As some of you might have noticed, I’m a castle fanatic. I’m also on a mission to visit all the best castles in Europe. It comes as no surprise then that I headed back to France – countries with one of the most beautiful castles in the world. It has the stunning castles of Loire Valley, gorgeous Mont St-Michel, Versailles and many smaller residence palaces.
However, with Versailles being the most famous castle near Paris, I wouldn’t call it my favorite. Vaux le Vicomte castle stole my heart.
When you’re itching for a chateau not very far Paris, consider Vaux le Vicomte. It’s an intimate alternative to the flash and crowds of Versailles. A lot of historians believe that Vaux Le Vicomte is the most important palace in France. It inspired Louis the XIV to build Versailles, the most luxurious palace in the world. But it also has a great story.
Vaux le Vicomte castle
My experience at Vaux le Vicomte
While almost every visitor to France has heard of Versailles, Loire Valley, or even Fontainebleau, I feel like almost noone knows Vaux le Vicomte. Which is actually pretty funny, because most of you have probably seen this castles in movies or well-known photoshoots.

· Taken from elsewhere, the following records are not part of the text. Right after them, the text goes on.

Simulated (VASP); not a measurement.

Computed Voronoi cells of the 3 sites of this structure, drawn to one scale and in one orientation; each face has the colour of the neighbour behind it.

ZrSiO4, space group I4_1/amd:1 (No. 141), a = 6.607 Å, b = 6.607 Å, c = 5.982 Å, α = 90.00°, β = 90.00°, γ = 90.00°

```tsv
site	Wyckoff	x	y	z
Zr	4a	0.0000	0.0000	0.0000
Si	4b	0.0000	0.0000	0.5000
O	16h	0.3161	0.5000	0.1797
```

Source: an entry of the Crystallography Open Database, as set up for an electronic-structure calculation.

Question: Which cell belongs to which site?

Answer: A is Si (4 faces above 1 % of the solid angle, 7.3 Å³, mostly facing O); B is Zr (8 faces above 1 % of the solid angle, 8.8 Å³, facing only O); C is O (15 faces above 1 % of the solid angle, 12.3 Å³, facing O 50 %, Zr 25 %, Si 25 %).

Man in the Iron Mask with Leonardo diCaprio, Marie Antoinette with Kirsten Dunst, Vatel with Uma Thurman, or even Moonraker James Bond with Roger Moore and many other movies were filmed here.
Many of these films were supposedly set in Versailles, but actually filmed at Vaux le Vicomte. Do you see the resemblance now? Recently, even Victoria’s Secret did a photoshoot at Vaux le Vicomte.
But I was kind of glad that this little gem isn’t very popular. As a result there was almost noone there And trust me – I visited in the high season. I was strolling around barely seeing any other visitors for ages. It felt very intimate without hordes of tourists shuffling through from room to room. It was quite a shock after Versailles, or Loire Valley castles.
I also loved the fact that you could rent the period dresses. What’s better than visiting the castle dressed up like a Baroque royalty? Speaking of quirky things I think Vaux le Vicomte had the best gift store I’ve ever seen, especially if you’re a girl. Don’t make my mistake and leave the gift buying activity for the last couple – you won’t find such cute things anywhere else.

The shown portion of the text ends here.